Word Counter computes its statistics with native JavaScript String methods and a small set of RegExp patterns. The character count uses text.length (which counts UTF-16 code units, not graphemes — see below for the emoji caveat). Characters-without-spaces strip whitespace using /\s/ before counting. Word counting lowercases the input, replaces non-word, non-apostrophe, non-hyphen characters with spaces, splits on /\s+/, and filters empty strings.
The whitespace-split approach is the standard newsroom and word-processor word count and matches Microsoft Word and Google Docs within a few percent. It works for any language that separates words with whitespace — English, French, German, Spanish, Russian, and so on — but it produces incorrect counts for Chinese, Japanese, Korean, and Thai, which write words contiguously without spaces. For accurate CJK word boundaries you would need Intl.Segmenter with the 'word' granularity, which is more expensive and currently not used here for performance reasons.
Sentence detection splits on /[.!?]+/ and filters empty fragments. This is fast but naive: 'Mr. Smith arrived at 3 p.m.' counts as four sentences because of the abbreviation periods. If your text has many abbreviations, the sentence count and the average words-per-sentence statistic will be skewed. Paragraph detection uses /\n\s*\n/ to split on blank lines, which matches the convention used by Markdown and most word processors.
Keyword density excludes a built-in stopword list (the most common articles, conjunctions, prepositions, and pronouns) and considers only words of three or more characters. Frequency is counted in a JavaScript Map keyed by the lowercased word. The top five keywords are selected by sorting the entries by count and slicing — O(n log n) over the unique-word count, which is fast even for tens of thousands of words.
Reading time uses 200 words per minute (the conservative end of the adult silent-reading range; the academic average is closer to 238 wpm but 200 leaves a buffer for unfamiliar material). Speaking time uses 130 wpm, which matches the typical conversational pace and is slightly slower than a presentation pace of 150 wpm. Both numbers round up so partial minutes show as the next whole minute.

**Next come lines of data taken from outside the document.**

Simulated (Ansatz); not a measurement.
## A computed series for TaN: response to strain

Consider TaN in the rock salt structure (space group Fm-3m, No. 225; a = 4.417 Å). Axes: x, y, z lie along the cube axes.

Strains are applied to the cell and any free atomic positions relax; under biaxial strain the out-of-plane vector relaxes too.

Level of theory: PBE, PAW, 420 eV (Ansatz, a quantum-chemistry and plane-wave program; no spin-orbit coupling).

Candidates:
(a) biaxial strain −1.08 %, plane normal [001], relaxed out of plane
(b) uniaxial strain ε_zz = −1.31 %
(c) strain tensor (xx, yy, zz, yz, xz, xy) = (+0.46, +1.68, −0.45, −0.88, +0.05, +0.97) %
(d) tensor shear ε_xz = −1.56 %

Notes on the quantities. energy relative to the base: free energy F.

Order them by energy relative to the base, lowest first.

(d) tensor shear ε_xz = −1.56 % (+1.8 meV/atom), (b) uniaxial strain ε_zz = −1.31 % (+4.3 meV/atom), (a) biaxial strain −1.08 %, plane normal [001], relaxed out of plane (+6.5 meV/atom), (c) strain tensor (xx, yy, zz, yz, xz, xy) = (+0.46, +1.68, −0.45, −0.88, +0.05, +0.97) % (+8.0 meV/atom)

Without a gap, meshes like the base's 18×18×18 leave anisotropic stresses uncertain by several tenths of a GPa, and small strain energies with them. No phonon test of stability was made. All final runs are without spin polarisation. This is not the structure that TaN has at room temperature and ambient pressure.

Lexical diversity is the ratio of unique words to total words, presented as a percentage. A short text trivially has high diversity (every word is likely unique); a long text with a low diversity score signals repetitive vocabulary. This is a rough version of the Type-Token Ratio used in linguistics and is most informative when comparing two texts of similar length rather than as an absolute measure.
All statistics recompute via a useMemo hook on every text change, so the panel updates as you type. Each pass is O(n) over the input, which means even multi-thousand-word essays stay interactive. Settings, including the live tab, persist via localStorage. No fetch call is made and no analytics on the input is sent — the page operates entirely client-side.